Honoree: Phil Andrews An Advocate For Business And Community


BHM-CUBEPhil Andrews knows how to run a business.

The PR professional owns his own firm, P. A. Public Relations Company, and he started his own franchise of barbershops known as the Haircut Hut that operated for 10 years. Today, he relies on that experience to serve Long Island’s minority-owned business community as president of the Long Island African American Chamber of Commerce, which serves Nassau, Suffolk, Queens and Kings Counties. It’s one of several community positions that allow him to aid the African American community.

“I was a small business owner, so I know kind of what they need,” he said. “A lot of times, chamber of commerce presidents never really opened up a business or may not have a business. Being that I come from the background of business, that gave me some more insight into some of the things that they needed help with.”

10 Phil Andrews

The chamber of commerce helps minority business with certification and ensures that they are well-represented in the small business community. Andrews says that the chamber is currently looking forward to providing even more resources to African Americans in the business community.

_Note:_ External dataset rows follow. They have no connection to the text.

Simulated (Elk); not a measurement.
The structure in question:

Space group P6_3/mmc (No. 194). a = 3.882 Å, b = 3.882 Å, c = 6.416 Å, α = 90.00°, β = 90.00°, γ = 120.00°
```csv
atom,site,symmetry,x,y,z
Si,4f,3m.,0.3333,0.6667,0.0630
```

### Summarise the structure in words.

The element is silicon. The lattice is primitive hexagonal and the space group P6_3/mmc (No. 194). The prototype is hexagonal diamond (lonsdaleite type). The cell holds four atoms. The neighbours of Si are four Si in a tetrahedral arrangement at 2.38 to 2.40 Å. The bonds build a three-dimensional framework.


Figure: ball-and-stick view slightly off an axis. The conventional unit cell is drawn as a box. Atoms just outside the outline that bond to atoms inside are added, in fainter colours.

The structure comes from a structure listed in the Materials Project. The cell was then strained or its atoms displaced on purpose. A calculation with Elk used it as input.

“One of the things that we’re trying to do is, for one, get more businesses certified and also create a business directory in the African American community because so many businesses have closed down,” he said. “So, you have to develop like a community around business, a network, building a social fabric.”

But Andrews’ work doesn’t stop with the chamber. He is also the president of the Black Public Relations Society-New York. In this position, Andrews works to get more minorities involved in the PR industry in order to make the professional world more diverse. The job focuses on linking minorities to internships and connections, so that they can propel their career.

“We’re trying to get some PR professionals in the higher echelons in the PR industry, so they can be a role model,” he said.

Andrews’ work also extends to charity and mentorship. Between 2009 and 2013, he was the president of The 100 Black Men of Long Island, a non-profit in which he served as a mentor for young people by organizing trips, helping them develop their financial literacy and organizing an academic history bowl. He is still a certified mentor and works to encourage young men to apply themselves and be the best that they can.

He is also on the board of the Interfaith Nutrition Network (The INN)—a Long Island-based soup kitchen that serves the hungry and the homeless. He is the only African American member of the board. Andrews discovered the INN as a young man under the mentorship of a personal role model named Silas Jenkins, who was one of the Tuskegee Airmen, a group of famed African American pilots during World War II. He remembers Jenkins taking him to the INN and telling him about the need for mentorship programs.

“He used to always talk to me about education and being involved in the community,” Andrews said.

Andrews said that he has other role models who have shaped his life, especially his aunt Frances Virginia Young, an acting church pastor. With her, a young Andrews would help pick up the children in her neighborhood for church on Sundays. Andrews describes her as a woman of integrity who was an involved and respected member of her community.

“It’s kind of embedded in me to give back to the community and help,” Andrews said. “That’s where I got some of my early leadership principles from.”